Earlier this month, Victorian Liberal Senator James Paterson said while Blue Poles had proved a very good investment, it was inappropriate for the Federal Government to retain one of the world’s most expensive artworks.

Speaking for the first time on the furore, NGA director Dr Gerard Vaughan said he had refused to comment publicly before because the suggestion was “such a ludicrous concept” and “manifestly absurd”.

“Blue Poles is one of the greatest pictures in the world,” he told Margaret Throsby’s Midday Interview.

“It’s a fantastic thing that the National Gallery of Australia, the people of Australia, own one of the greatest pictures in the world and certainly perhaps the greatest American picture of the 20th century.”

The controversial artwork was bought in 1973 with the approval of then-prime minister Gough Whitlam for a record $1.3 million.

Portrait of Dr Gerard Vaughan.

The purchase, which divided public opinion, draws a significant number of visitors to the National Gallery of Australia in Canberra each year.

The painting is on loan to the Royal Academy of Arts in London, where it is showing in the current exhibition, Abstract Expressionism.

Dr Vaughan said Blue Poles was one of the centrepieces of the exhibition — used on the catalogue cover and on posters around London and in advertising.

“It’s the most astonishing show of American abstract expressionism, just masterpiece after masterpiece. But Blue Poles stands supreme,” he said.

“I was there on the day of the press view … and at every moment of the day there was a crowd of people around it because they had never seen it before. I think it is something we should be very proud of.”

Blue Poles ‘a national treasure’: Mathias Cormann

Senator Paterson suggested the art work was estimated at $350 million for insurance purposes.

“But my view is that it’s not appropriate for the Federal Government to own a single piece of art worth $350 million, it would be one of the most expensive paintings in the world,” he said in October.

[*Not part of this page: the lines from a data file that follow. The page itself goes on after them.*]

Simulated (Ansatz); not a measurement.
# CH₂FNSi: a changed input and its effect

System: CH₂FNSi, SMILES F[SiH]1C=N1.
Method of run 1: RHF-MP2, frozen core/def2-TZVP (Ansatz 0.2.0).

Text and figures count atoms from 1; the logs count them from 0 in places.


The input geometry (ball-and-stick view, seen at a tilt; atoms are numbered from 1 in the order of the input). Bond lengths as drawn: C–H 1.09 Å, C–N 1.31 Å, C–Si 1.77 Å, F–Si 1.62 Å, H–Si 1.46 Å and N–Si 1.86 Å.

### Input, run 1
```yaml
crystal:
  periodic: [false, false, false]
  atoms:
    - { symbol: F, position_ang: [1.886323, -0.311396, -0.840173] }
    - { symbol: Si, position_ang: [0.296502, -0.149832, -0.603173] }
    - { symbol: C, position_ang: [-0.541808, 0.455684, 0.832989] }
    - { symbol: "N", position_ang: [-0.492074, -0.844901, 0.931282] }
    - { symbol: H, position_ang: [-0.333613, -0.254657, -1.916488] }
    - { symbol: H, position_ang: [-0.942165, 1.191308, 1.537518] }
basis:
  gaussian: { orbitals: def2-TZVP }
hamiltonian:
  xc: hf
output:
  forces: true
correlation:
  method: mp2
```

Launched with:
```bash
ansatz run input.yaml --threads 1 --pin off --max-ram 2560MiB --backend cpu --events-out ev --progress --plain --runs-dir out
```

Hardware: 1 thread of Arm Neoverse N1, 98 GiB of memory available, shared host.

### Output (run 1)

“It’ll only be worth something to taxpayers when we sell it.”

Finance Minister Mathias Cormann said at the time he was pleased Senator Paterson was looking for ways to improve the budget bottom line but that it was a matter for the board of the National Gallery.

“It is a national treasure, and I can’t see it being sold,” Senator Cormann said.

Dr Vaughan has previously refused to comment on speculation among art experts the painting was now worth at least several hundred million dollars.

He told the ABC last month it would be some time before the painting travelled overseas again due to the logistical challenges of shipping such a large canvas.

“I think I can say it with absolute certainty there’s no way Blue Poles will ever be for sale.”